Nikki Giovanni. Last night I rode over to Pasadena in search of THE Nikki Giovanni. And I found her. Standing behind a podium at CalTech, speaking to a crowd over 700. Let me clear things up: Nikki Giovanni was scheduled to speak during CalTech's Social Activists Lecture Series last night and I attended.
Three things you should know about me and Nikki Giovanni. One, when I was in elementary school in Woodlawn Ohio every other month Nikki Giovanni would visit my classroom and read poetry. Although quite small, I always sensed she was someone special who seemed very grounded in the conjuring of "words". Two, during my last year of high school my mom and her husband Ron moved us from the townhomes of Springdale to a house on Burns Avenue. Burns Avenue is the street where Nikki Giovanni grew up; a landmark she frequently mentions in her writing. We moved literally one block away from her legendary home. [It's also worth noting, a good friend of mine from high school and also senior class president, Tracey Farley Artis, laid claim that her family actually moved into the Burns Avenue landmark once the Giovanni's moved out.] Three, over the Winter Holidays my mom's youngest brother, Roger—my favorite, creative, smart, good-looking uncle, paid me a visit at my dad's. Once he arrived, he handed me three books—a collection of Langston Hughes' poems called DON'T YOU TURN BACK, and two Nikki Giovanni collections: The Women and the Men and Cotton Candy on a Rainy Day. He found them at a yard sale.
Needless to say, last night was special for me. Although I arrived a bit late and was seated in the balcony with only a birds-eye view of Mz Giovanni, it was a night of inspiration and thought and truth. When I walked in she was dropping knowledge about Mars, about black folk and the Middle Passage, about those 17th-century Africans making a decision to live, to endure their new unwelcoming world across the Atlantic, about if there's anybody on this planet who'd understand how to transport and survive a far away place like Mars, it would be black Americans. It was moving.
She also re-told the haunting and horrific story of Emmitt Till's murder. I didn't know he was slightly overweight; I didn't know he stuttered; I didn't know he suffered with polio and walked with a limp. I didn't know his murderers drilled a hole into his eye before dumping him in that water. I didn't know the town's sheriff said that it was a shame his mother kept his casket open; I didn't know his mother said she kept his casket open to show the entire world THE SHAME.

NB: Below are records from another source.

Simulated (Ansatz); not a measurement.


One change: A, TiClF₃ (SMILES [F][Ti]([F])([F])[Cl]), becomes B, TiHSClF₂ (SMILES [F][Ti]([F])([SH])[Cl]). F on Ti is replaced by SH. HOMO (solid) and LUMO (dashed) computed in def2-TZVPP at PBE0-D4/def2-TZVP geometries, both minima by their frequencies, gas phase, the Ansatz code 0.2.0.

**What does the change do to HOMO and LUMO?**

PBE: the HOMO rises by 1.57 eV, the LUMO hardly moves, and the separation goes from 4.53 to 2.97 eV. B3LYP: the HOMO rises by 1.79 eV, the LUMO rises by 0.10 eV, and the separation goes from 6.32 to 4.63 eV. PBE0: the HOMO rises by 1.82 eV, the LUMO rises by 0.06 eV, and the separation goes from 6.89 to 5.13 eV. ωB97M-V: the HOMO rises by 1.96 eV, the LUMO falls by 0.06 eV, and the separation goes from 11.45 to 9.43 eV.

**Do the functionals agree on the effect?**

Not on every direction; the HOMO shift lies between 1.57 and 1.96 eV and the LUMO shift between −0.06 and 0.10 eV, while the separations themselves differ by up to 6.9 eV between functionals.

I sat there listening to Nikki, laughing with Nikki, crying with Nikki, and I wondered if her shadowy presence in my childhood watered my creative seeds. If I owe a bit of my creative journey to her. And then I remembered something so spectacular. When I was in the first grade I wrote and illustrated a book. It was called THE SILLY PUPPET—about a puppet boy who was willing to do anything, anywhere, including kissing the ground and jumping to the sky. It won the Young Author's Award. The award ceremony was in an auditorium somewhere in Cincinnati. I remembered being a bit late and forced to sit in a far away seat, but when they called my name to receive the award, guess who was my presenter... Yes, Miss Nikki Giovanni.
Last night was not quite coming full circle, but it damn sure was very close.